The team was given three mandates: (1) to record new archaeological sites; (2) to conduct surface collection in search of new pre-Inca ceramic styles; and (3) to photographically and graphically document any surviving elements of the reported brightly colored polychrome mummy bundle. Such textile-wrapped bundles, commonly well-preserved in the arid coastal desert sands, were rarely encountered in the Andean highlands.
The expedition was highly productive. The joint UC Berkeley–University of Cuzco team traveled to Pampachiri over mountain passes above 13,000 feet. From the air, the town appears in the shape of a puma — much like the ground plan of Inca Cuzco — as first noted by Rowe (1967) (Figure 1). The team successfully documented and photographed surviving fragments of the sought-after mummy bundle textiles, which had been protected and stored in the town's high school. All surviving textile elements were recorded and photographed. From one fragment, Dr. Grossman obtained a radiocarbon date of A.D. 1228 cal (UCLA 1497A).

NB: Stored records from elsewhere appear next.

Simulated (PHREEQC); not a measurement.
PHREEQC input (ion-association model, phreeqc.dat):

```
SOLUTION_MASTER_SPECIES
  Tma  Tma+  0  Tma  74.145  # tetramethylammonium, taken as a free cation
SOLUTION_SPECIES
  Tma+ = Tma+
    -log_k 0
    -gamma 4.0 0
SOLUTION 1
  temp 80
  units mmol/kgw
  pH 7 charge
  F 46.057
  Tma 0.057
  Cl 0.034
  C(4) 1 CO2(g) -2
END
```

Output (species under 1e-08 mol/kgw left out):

Local Pampachiri guides aided the team at every turn, helping to locate the textiles and guiding the search for ceramic surface collections and architectural documentation at two important, well-preserved pre-Inca settlements on either side of the river separating the Departments of Apurímac and Ayacucho. The townspeople also openly shared their oral histories about the two abandoned settlements and provided knowledgeable village guides to aid in recording the prehistoric and colonial sites.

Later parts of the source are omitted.